A primary issue in the litigation unleashed by application of the salary-basis test to public-sector employees has been whether, under that test, an employee's pay is "subject to" disciplinary or other deductions whenever there exists a theoretical possibility of such deductions, or rather only when there is something more to suggest that the employee is actually vulnerable to having his pay reduced. Petitioners in [*460] effect argue for something close to the former view; they contend that because the police manual nominally subjects all department employees to a range of disciplinary sanctions that includes disciplinary deductions in pay, and because a single sergeant was actually subjected to a disciplinary deduction, they are "subject to" such deductions and hence non-exempt under the FLSA.2

The Court of Appeals rejected petitioners' approach, saying that "[t]he mere possibility of an improper deduction in pay does not defeat an employee's salaried status" if no practice of making deductions exists. 65 F. 3d, at 710-711. In the Court of Appeals' view, a "one-time incident" in which a disciplinary [**911] deduction is taken under "unique circumstances" does not defeat the salaried status of employees. Id., at 711. (In this case the sergeant in question, who had violated a residency rule, agreed to a reduction in pay as an alternative to termination of his employment.) The requirement of actual deductions was also imposed in an earlier ruling by the Eighth Circuit, McDonnell v. Omaha, 999 F. 2d 293, 296-297 (1993), cert. denied, 510 U. S. 1163 (1994), and in an Eleventh Circuit case, Atlanta Professional Firefighters Union, Local 134 v. Atlanta, supra, at 805. [***90] Other Circuits have rejected the requirement, Yourman v. Dinkins, 84 F. 3d 655, 656 (CA2 1996), cert. pending, No. 96-152; Carpenter v. Denver, supra, at 359-360; Bankston v. Illinois, supra, at 1253; Kinney v. District of Columbia, 994 F. 2d 6, 10-11 (CADC 1993); Abshire v. County of Kern, 908 F. 2d 483, 486-488 (CA9 1990), cert. denied, 498 U. S. 1068 (1991); or else have imposed a requirement of actual deductions only in the face of vagueness or ambiguity in the governing policy, Michigan Assn. of Governmental Employees v. Michigan Dept. of Corrections, 992 F. 2d 82, 86 (CA6 1993).

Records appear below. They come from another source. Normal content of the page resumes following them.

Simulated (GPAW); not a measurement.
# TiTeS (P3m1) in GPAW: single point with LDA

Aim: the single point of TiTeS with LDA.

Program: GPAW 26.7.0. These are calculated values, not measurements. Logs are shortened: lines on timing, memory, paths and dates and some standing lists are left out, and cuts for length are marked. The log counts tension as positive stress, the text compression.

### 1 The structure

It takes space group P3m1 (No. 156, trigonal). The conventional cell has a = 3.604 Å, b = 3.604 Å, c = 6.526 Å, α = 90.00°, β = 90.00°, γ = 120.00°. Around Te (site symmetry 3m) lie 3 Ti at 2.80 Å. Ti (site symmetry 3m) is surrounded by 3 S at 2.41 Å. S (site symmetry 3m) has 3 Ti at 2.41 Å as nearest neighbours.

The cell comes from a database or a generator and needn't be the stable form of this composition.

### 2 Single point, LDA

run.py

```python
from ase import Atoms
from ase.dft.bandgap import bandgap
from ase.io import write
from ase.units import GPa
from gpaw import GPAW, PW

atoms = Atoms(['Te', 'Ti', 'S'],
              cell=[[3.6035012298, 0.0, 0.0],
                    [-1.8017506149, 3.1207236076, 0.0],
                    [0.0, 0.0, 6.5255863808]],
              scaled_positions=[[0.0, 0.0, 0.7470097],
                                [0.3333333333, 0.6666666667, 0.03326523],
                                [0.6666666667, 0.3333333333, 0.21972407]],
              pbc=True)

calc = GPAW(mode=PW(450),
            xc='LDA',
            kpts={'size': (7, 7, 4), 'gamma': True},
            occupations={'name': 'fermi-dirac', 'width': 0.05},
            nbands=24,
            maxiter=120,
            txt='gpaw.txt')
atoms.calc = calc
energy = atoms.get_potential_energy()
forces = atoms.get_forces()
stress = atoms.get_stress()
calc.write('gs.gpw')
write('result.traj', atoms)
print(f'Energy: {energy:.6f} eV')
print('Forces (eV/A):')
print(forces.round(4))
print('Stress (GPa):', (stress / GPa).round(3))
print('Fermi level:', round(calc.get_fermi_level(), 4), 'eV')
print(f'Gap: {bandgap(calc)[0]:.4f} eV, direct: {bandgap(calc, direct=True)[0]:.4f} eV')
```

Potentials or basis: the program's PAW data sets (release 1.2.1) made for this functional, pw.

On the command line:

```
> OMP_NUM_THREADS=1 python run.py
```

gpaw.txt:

[*461] [5] The Secretary of Labor, in an amicus brief filed at the request of the Court, interprets the salary-basis test to deny exempt status when employees are covered by a policy that permits disciplinary or other deductions in pay "as a practical matter." That standard is met, the Secretary says, if there is either an actual practice of making such deductions or an employment policy that creates a "significant likelihood" of such deductions. The Secretary's approach rejects a wooden requirement of actual deductions, but in their absence it requires a clear and particularized policy--one which "effectively communicates" that deductions will be made in specified circumstances. This avoids the imposition of massive and unanticipated overtime liability (including the possibility of substantial liquidated damages, see, e. g., Kinney v. District of Columbia, supra, at 12) in situations in which a vague or broadly worded policy is nominally applicable to a whole range of personnel but is not "significantly likely" to be invoked against salaried employees.

Because the salary-basis test is a creature of the Secretary's own regulations, his interpretation of it is, under our jurisprudence, controlling unless "'plainly erroneous or inconsistent with the regulation.'" Robertson v. Methow Valley Citizens Council, 490 U. S. 332, 359 (1989) (quoting Bowles v. Seminole Rock & Sand Co., 325 U. S. 410, 414 (1945)). That deferential standard is easily met here. The critical phrase "subject to" comfortably bears the meaning the Secretary assigns. See American Heritage Dictionary 1788 (3d ed. 1992) (def. 2: defining "subject to" to mean "prone; disposed"; giving as an example "a child who is subject to colds"); Webster's New International Dictionary 2509 (2d ed. 1950) (def. 3: defining "subject to" to mean "[e]xposed; liable; prone; disposed"; giving as an example "a country subject to extreme heat").

[6] The Secretary's approach is usefully illustrated by reference to this case. The policy on which petitioners rely is contained in a section of the police manual that lists a total of [*462] 58 possible rule violations and specifies the range of penalties associated with each. All department employees are nominally covered by the manual, and some of the specified penalties involve disciplinary deductions in pay. Under the Secretary's view, that is not enough to render petitioners' pay "subject to" disciplinary deductions within the meaning of the salary-basis test. This is so because the manual does not "effectively communicate" that pay deductions are an anticipated form of punishment for employees in petitioners' category, since it is perfectly possible to give full effect to every aspect of the manual without drawing [***91] any inference of that sort. If the statement of available penalties applied solely to petitioners, matters would be different; but since it applies both to petitioners and to employees who are unquestionably not paid on a salary basis, the expressed availability of disciplinary deductions may have reference only to the latter. No clear inference can be drawn as to the likelihood of a sanction's being [**912] applied to employees such as petitioners. Nor, under the Secretary's approach, is such a likelihood established by the one-time deduction in a sergeant's pay, under unusual circumstances.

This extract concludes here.